Transforming into a mass leader to be Tharoor’s biggest challenge

Factional leaders and the high command are closely watching how he will handle the murky group politics in the state.
Party workers receiving Shashi Tharoor, who was recently inducted into the Congress Working Committee, at the Thiruvananthapuram international airport on Friday evening | Vincent Pulickal
Party workers receiving Shashi Tharoor, who was recently inducted into the Congress Working Committee, at the Thiruvananthapuram international airport on Friday evening | Vincent Pulickal

THIRUVANANTHAPURAM: The warmth could be missing. On the first visit to his home state following his recent induction into the Congress Working Committee (CWC), Shashi Tharoor is expected to be greeted by disingenuous smiles. The fractious factions, which never really enjoyed a rapport with Tharoor, are expected to call a truce and provide him with the space to move around freely.

Apart from a reception by the Thiruvananthapuram DCC, all senior leaders were in Puthuppally on Friday. The leaders of both the ‘A’ and ‘I’ factions have been downplaying Tharoor’s homecoming, even while praising his inclusion in the top decision-making body of the party.

By inducting him into the CWC, the high command has sought to display its willingness to accommodate even a rebel leader and pat itself on the back for what it sees as an instance of inner-party democracy.

On the other hand, this has placed the ball in Tharoor’s court. Factional leaders and the high command are closely watching how he will handle the murky group politics in the state. Although the state leadership agrees with Tharoor’s acceptability among a section of the middle class, upper middle class and youth, he has yet to find acceptance with the rank and file. It is now up to Tharoor to prove before the high command that he has a plan to revive the organisation and attract all factions.

“There is widespread criticism against the way in which his office in Thiruvananthapuram is functioning,” said a senior Congress leader. “It is detached from the average citizen and ordinary Congress workers. He may have acceptability among sections of the public. But he has yet to win the trust of ordinary party activists,” he told TNIE.  

Tharoor’s biggest challenge will be to live up to the aspirations of ordinary workers and the public. And this assumes greater importance given the larger-than-life image being accorded to the late Oommen Chandy. “Every Congress leader is now being compared to Oommen Chandy. Apart from A K Antony, all of them have only the support of their respective groups and workers,” said a veteran Congress leader.

“Oommen Chandy overcame his limitations to become a true people’s leader. If Tharoor wants to prove his ability as a leader he will have to change his current working style. Otherwise, the groups will slowly outgrow him,” he said.   

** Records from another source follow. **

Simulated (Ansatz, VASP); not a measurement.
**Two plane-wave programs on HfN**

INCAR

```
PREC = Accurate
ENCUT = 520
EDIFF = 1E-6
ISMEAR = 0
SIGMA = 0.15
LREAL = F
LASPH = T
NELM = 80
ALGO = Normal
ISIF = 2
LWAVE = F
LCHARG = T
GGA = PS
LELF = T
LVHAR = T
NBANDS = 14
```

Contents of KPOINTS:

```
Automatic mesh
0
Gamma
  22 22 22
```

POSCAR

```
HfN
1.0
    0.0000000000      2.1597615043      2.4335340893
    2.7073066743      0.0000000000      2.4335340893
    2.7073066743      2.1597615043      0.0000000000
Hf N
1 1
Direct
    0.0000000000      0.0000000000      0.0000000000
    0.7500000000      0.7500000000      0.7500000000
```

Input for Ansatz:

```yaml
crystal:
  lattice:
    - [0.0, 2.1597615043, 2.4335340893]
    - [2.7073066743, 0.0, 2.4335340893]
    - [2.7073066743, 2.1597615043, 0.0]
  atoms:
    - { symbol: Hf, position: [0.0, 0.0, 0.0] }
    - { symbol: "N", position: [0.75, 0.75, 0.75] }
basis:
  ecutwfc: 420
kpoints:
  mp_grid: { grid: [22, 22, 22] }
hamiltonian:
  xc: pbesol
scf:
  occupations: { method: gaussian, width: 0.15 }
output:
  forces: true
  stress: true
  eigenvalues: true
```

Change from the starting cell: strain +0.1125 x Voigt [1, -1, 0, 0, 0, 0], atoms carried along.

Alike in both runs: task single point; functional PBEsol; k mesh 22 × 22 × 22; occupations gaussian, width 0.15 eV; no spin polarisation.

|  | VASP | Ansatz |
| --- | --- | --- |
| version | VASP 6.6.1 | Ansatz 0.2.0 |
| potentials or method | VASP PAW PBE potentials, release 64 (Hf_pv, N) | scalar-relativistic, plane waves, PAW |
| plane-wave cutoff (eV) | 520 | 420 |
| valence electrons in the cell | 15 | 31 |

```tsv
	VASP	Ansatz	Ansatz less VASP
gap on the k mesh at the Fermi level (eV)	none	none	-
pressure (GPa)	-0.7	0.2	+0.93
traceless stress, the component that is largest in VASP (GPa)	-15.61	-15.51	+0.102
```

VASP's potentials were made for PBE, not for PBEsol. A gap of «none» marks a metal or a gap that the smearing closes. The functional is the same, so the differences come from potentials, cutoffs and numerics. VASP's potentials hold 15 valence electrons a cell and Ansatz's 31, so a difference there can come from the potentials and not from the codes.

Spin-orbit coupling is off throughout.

The Tharoor camp also recognises this challenge. “Tharoor’s position within the party will help improve the organisation and accord it a political upper hand,” M K Raghavan MP told TNIE. “The CPM currently enjoys the political upper hand. We could change that,” he said.

Tharoor also understands that even though the various groups may not like his positions, they would have to accommodate the CWC member who got the most votes from Kerala. “He could be accorded some leeway, but only within the organisational structure,” a senior ‘A’ group leader said.